Welcome to my blog - a scrapbook of memories, ideas and inspirations.

Monday, December 13, 2010

Expectations

“Happiness equals reality minus expectations."


There is a shortage of joy and laughter in the world and a surplus of expectations, which leads to disappointment.   When we set expectations,  we put unnecessary pressure on ourselves and on others to meet our standards.  Expectations  limit our vision of reality and the future.  By expecting or demanding something based on our past experiences, we become too concerned about what should happen vs. what is happening and what could happen.  



Unmet expectations result in stress and aggravation.  Lowering expectations is an attitude adjustment, which allows us to stay sensible and lighthearted, creating opportunities for positive changes in our lives.  Exterminating expectations, allows seeing things through the eyes of others, a perspective that may be unexpected. 


The solution to stress is changing the outlook from demanding something to hoping for something.  Words like "expect, should, and must" create tension, and therefore, cause stress.  Words like "want, wish, need" are better, but are still demanding and self centered.  Switching from expectation to wishful thinking is a matter of perspective.


The best approach to dealing with others is motivation. the use of phrases such as: "I hope to see", "I would like", and "I would be thankful for" is a form of positive reinforcement.  To see the difference between expectations and hopes, try the following exercise and note the difference in how you feel:


Say "I expect you to do ___ or I will be upset." 

Then say: "I want you to _________. It would make me very happy." 

Now say this: "I will be grateful if you do______." 

Do you notice the difference between these three? 


Any statement that begins with "If you cared about me you would have" imposes conditions. Conditions, in turn, impose stress. The more someone fulfills our expectations in an attempt to please us, the more we want and expect of this person. One day, our bar will be raised too hight and someone will fail to make it, causing disappointment.

There is a famous saying "if you love someone, set them free".  Literally, it means that loving someone does not entitle us to use our love as a manipulation tool.  in other words, love does not entitle anyone to expectations or conditions on having that love.  


Respect, affection and love are all choices we make.  All three are unconditional gifts of kindness and care, which do not come with the right of entitlement.  Genuine love or affection for someone does not come with an ownership certificate.  We cannot control other people's actions, and therefore, any expectations and conditions imposed on others are futile.  
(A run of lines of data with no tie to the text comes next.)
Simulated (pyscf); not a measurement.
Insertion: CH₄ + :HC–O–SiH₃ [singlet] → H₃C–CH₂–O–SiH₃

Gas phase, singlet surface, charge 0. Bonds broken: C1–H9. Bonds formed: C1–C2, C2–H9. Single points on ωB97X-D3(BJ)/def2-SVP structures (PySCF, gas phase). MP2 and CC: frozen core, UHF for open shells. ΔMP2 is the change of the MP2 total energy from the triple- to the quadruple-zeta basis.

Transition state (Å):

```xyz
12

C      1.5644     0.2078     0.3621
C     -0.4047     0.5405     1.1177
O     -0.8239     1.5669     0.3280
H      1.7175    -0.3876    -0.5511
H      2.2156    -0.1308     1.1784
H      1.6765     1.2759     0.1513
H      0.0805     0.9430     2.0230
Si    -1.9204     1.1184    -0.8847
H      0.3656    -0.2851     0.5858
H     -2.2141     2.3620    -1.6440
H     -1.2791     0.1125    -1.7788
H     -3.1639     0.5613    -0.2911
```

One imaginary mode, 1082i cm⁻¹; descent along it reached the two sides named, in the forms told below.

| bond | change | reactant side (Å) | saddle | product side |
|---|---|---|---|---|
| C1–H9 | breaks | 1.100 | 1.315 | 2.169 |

Happiness is a function of our mind, it is a gage on reality without the expectations. There are two ways of keeping our mind in check: re-evaluating our reality and lowering our expectations. Unfortunately, no one wants to try the latter.  People would rather stay depressed than be thankful for what they have accomplished. 


Fortunately, it is possible to achieve success and happiness at the same time.  We are not here to live up to other people's expectations. We are here to meet our own goals and fulfill our own dreams.  However, if we lower our expectations of others, almost everyone will exceed them.